The capacity of any of these schemes could be increased considerably by the installation of a larger turbine and also of a small generating set of about 15 horsepower, which if run during the night would prevent the waste of water that occurs in running a large turbine on light load. The working expenses would be greater, as an attendant would have to be on hand to change the load from one machine to the other. As the additional power can be obtained more cheaply by utilising a greater fall, we consider that, at present, there is nothing to warrant the adoption of such means of increasing the output.

The dam in No. 2 Proposal is likely to lose much of its capacity through slips occuring in the gorge. This trouble would not be so serious in No. 1 proposal as the stream changes in character above the road. The dam in No. 3 proposal is required as a diverting weir and not for storage.
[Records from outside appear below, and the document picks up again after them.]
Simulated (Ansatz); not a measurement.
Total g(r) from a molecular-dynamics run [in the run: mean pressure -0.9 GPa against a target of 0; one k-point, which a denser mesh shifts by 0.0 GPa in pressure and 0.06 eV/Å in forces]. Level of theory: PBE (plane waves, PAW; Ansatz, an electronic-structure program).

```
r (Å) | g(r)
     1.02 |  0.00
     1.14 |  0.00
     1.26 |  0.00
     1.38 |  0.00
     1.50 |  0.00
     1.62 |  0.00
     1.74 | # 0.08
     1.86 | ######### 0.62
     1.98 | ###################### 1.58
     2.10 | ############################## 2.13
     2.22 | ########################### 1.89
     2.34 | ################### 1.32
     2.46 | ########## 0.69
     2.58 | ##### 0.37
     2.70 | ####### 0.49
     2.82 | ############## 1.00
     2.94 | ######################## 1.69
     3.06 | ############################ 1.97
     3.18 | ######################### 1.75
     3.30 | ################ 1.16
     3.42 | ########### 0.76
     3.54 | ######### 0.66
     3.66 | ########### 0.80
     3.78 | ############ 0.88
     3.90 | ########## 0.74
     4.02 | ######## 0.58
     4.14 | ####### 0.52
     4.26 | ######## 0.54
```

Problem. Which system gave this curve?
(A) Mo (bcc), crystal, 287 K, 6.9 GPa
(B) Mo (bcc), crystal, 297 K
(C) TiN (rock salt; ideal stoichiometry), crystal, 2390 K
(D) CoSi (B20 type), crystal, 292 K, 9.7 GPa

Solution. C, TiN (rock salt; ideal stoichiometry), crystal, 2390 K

No standbye [standby] plant has been allowed for, as it is found that any “shutdowns” that occur are of such short duration that this additional expense is not warranted.

H. RICHMOND CLIMIE, B.SC. (GLASGOW)
A.M.I.C.E. A.M.I.E.E.

All the schemes have been designed to run for long periods without attendance. A bi-weekly visit to the power station is found sufficient for the successful operation of similar undertakings. An engineer, however, will be required to manage and generally look after the installation, read meters, collect revenue, install motors &o., make repairs when necessary &o. We have therefore debited half his salary against the cost of generation.

No. 2 proposal is suitable for lighting, and for [a] small motors, while No. 1 proposal would supply all requirements except cooking. No. 3 proposal would involve an additional annual charge of £216. The revenue derivable from cooking would certainly exceed this sum.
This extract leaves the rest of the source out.